We just had some customers report a bug. Not good. We didn’t get an exception email. All the tests passed. We couldn’t see anything untoward in the log files. But it was there. We could reproduce it, both in staging and in production. Not good at all.
But the weirdest thing was we couldn’t figure out the cause. Well I could see why the code was failing (after adding some extra log messages). But ‘git blame’ said those lines of code were unchanged in twelve months. Why hadn’t people complained before? Why hadn’t we noticed it?
After much hunting through log files we found the point when the feature last worked. It coincided with a deployment. That deployment was our Rails 2.3.4 forms vulnerability fix. And the bug was in a form – a missing form parameter that earlier versions of Rails ignored, the newer Rails was choking on.
But why didn’t the tests catch it?
After more hunting I saw that the Cucumber test that exercised the form didn’t have a “When I press the Update button” step. And the subsequent tests were passing, even though the update button hadn’t been pressed.
So I added the step in and made the feature pass. Then deployed it as an emergency fix.
However, what are the lessons to learn here (as there are always some)?
- Firstly, testing cannot catch everything.
- Secondly, the cracks in your tests are where the bugs are.

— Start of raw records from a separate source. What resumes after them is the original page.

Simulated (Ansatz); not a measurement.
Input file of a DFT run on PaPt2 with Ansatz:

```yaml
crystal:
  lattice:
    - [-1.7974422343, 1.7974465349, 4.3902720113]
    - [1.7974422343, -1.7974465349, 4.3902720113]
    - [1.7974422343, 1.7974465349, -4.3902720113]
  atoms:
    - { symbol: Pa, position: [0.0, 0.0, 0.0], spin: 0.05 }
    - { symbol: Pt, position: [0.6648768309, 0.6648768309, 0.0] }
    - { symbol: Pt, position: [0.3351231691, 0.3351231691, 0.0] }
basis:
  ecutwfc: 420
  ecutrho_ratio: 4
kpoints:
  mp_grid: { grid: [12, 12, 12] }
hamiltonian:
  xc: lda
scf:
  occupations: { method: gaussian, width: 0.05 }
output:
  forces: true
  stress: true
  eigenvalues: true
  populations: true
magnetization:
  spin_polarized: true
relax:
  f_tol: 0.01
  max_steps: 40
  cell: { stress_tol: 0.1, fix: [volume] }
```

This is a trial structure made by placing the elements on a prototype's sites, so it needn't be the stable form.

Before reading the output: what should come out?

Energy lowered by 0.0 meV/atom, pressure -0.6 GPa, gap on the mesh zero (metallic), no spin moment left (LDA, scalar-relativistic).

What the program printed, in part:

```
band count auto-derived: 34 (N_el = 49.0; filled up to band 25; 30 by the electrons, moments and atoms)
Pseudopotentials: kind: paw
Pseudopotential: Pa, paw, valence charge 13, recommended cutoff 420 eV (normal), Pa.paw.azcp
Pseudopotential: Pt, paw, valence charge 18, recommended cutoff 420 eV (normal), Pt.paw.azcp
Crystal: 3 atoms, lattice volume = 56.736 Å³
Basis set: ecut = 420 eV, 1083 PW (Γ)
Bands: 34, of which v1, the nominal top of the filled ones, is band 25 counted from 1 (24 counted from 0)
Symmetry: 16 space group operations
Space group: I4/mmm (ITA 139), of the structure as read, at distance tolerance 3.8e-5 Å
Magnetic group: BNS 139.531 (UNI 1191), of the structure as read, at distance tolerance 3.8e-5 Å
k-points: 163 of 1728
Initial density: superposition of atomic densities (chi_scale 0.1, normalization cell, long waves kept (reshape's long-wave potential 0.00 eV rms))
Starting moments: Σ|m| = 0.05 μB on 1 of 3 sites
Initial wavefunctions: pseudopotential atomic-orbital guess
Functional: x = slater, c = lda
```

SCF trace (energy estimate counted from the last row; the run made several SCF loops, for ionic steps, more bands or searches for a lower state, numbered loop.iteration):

- Thirdly, we probably need some sort of peer review for tests. I feel that this is more important than for code, because once the tests are right you can refactor the code without worry.
- Fourthly, you really need to log everything. Absolutely everything. Don’t worry about your huge log files – that’s what `logrotate` is for. Get it written down so that one time when you have an obscure bug, you’ll be able to find it easily.